In my college days at a small liberal arts college in Kirksville, Missouri, I kicked off my culinary career at a bistro called Il Spazio (bowdlerized from the Italian lo spazio, meaning “the space”), which had a brick-fired pizza oven. We tried all kinds of culinary experiments there, some of which actually appeared on our menu, from Thai chicken pies to the “chicken Denali” pizza, which was grilled chicken, green apple, and actual caramel drizzled on top.
But the most dramatic and unexpectedly delicious concoction we served was the Spam and Dorito Pizza, which is exactly what it sounds like: a cheese pizza cooked with cubes of Spam and topped with crushed-up Doritos. Think of it as a strange cross between the salty-sweet Spam Hawaiian pizza (you can find the recipe on Spam’s official website) and the crunchy delights of the taco pizza, all rolled up into one salty sauce explosion. Spam and Dorito Pizza was disgusting in concept but delicious in practice, and true to form, the residents of our small college town couldn’t get enough.
It should be noted that, in March of 2020, a Pizza Hut branch in the Philippines premiered the Spam Supreme Cheesy Bites Pizza, which not only tops the pizza itself with Spam but throws more Spam into a stuffed crust. So no matter how crazy this pie may seem, just know that it could have gotten weirder.

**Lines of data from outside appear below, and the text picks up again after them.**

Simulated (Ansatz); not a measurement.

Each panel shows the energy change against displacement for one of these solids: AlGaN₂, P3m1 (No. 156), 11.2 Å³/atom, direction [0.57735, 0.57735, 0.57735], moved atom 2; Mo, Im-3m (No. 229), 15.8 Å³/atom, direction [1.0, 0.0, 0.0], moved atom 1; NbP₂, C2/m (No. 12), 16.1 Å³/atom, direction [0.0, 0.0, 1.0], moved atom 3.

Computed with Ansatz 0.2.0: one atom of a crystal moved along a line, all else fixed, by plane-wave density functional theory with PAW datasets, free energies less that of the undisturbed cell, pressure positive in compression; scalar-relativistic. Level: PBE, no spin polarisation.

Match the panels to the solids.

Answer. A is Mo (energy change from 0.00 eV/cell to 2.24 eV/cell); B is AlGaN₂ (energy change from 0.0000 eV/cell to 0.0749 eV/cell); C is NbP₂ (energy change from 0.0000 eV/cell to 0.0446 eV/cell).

In preparation for Pizza Week, I thought back on this unique pie and decided to try to figure out its origins—and then see if it still held up to a non-college-student palate.
To solve the mystery of the Spam and Dorito Pizza’s murky provenance, I reached out to Bradley Steenhoek, one of the two owners of the now-shuttered Il Spazio. Steenhoek told me that before they opened Il Spazio, he and his husband and business partner (and former mayor of Kirksville) Jeff Newton had found a book about the best pizza places in the U.S. and what made them unique. An entry that mentioned Spam and Dorito pizza stood out to them. (Alas, he couldn’t remember the title, and my cursory searches through the annals of food literature turned up bupkis.)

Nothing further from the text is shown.